The Complexity of Team Cohesion

Originally Written: August 2016

Executive Summary

  • Team cohesion has been highlighted in a number of studies as a key driver of team performance
  • But it is very difficult to separate out the effects of team cohesion from team quality as well as momentum and feedback effects
  • Crucially the impact of team cohesion on team performance depends on how much time the head coach has been with the team
  • Signing new higher-quality players is a double-edged sword since team quality will rise but, at least initially, team cohesion will fall
  • And changing the head coach will also involve disruption effects particularly when there was a high level of team cohesion under the previous head coach and the inevitable resistance to change

Ben Darwin, the former Australian rugby international, now runs his own sports consultancy, Gain Line Analytics. The main focus of his work is team cohesion which he measures by his own trademarked metric, the Team Work Index (TWI). Ben has found that TWI accounts for as much as 40% of on field performance. I had a long Skype call with Ben when he was just starting out as an analyst and found him to be very personable and knowledgeable. His experience in elite team sport gives him a real insight into the dynamics of team building and how to create (and destroy) that critical sporting intangible, team spirit.

I don’t know exactly how Ben defines team cohesion (TWI is his intellectual property) but I am pretty sure that fundamentally it must be a measure of how much time that players on a team have played together, what I would call team shared experience (TSE). The relationship between TSE and team performance has been the subject of several academic studies. One of the first on the subject was published in 2002 by Berman et al. who used basketball data and found a significant link between TSE and team performance in the NBA. Along with my co-author, Andy Lockett, I have just published a study in the Journal of Management Studies using data from the FA Premier League over the ten years, 1996 – 2006, and we also found that TSE was a significant driver of team performance.

A significant link between TSE and team performance is no surprise. The difficulty arises in unravelling the multitude of factors influencing team performance. The analytical problem is necessarily a multivariate one with the estimated impact of TSE on team performance crucially affected by how you control for team quality as well as the dynamics and feedback effects. Increased TSE will improve team performance but better team performance can mean higher TSE in the future as teams try to retain a successful squad. The relationship runs both ways. And, of course, the added complication is that the richest teams have the financial power to be better able to recruit and retain top quality players. But how much of their success is down to recruiting the best players and how much is down to building team cohesion between these top players? That in turn raises the question of the role of the coaching staff in integrating a group of individual players both tactically and emotionally. It follows that the coaching input should also be included as a driver of team performance. Modelling all of these possible factors is a very complex analytical problem but crucial to producing insights into team performance that have practical relevance. No wonder that it took Andy and myself nearly ten years to complete our research and get it published in a top academic journal.

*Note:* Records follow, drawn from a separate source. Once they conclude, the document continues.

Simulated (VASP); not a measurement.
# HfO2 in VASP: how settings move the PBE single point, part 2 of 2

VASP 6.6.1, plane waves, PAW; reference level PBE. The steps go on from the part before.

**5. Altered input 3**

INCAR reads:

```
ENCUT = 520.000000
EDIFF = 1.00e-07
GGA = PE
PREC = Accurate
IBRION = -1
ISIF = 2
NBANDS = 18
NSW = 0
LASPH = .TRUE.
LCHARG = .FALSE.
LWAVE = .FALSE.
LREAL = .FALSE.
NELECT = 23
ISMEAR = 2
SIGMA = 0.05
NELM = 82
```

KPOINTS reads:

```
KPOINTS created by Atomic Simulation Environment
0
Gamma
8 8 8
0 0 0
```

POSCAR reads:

The most important finding of our model of team performance in Premiership football, after controlling for team quality using wage costs as well as average team age and career experience, is that it is not player TSE on its own that has the most significant impact on team performance. Rather it is the interaction of player TSE and the length of time that the head coach has spent with the team (i.e. coach TSE). In other words, it is the shared experience of players and coaches together than drives performance. And the effect remains strong even after allowing for the dynamics of team performance across seasons (i.e. momentum effects) as well as the previously discussed feedback effects. There is a complex interaction between player TSE and coach TSE as shown in Figure 1 below which uses three different scenarios – low player TSE, moderate player TSE and high player TSE – to illustrate how the impact of an increase in player TSE on team performance changes as player TSE increases and as coach TSE increases. The biggest impact of building team cohesion occurs when teams have relatively low levels of player TSE, and the impact increases the longer that the coach has been with the team.

Blog 4 Graphic

Our model of team performance captures very well the trade-off facing teams when they recruit new players. Signing players of higher quality will increase team quality but will reduce team cohesion. Player turnover is a double-edged sword when player TSE is so important. And the same goes for changing the head coach which immediately wipes out all of the player-coach TSE. The new head coach will start with zero shared experience with the existing squad. Our model actually shows that the negative disruption effect of a new coach will be highest when the team has a high level of player TSE. A group of players who have been together for a long period may be particularly resistant to the changes introduced by a new coach as well as potentially reacting negatively to the increased uncertainty about their status in the team.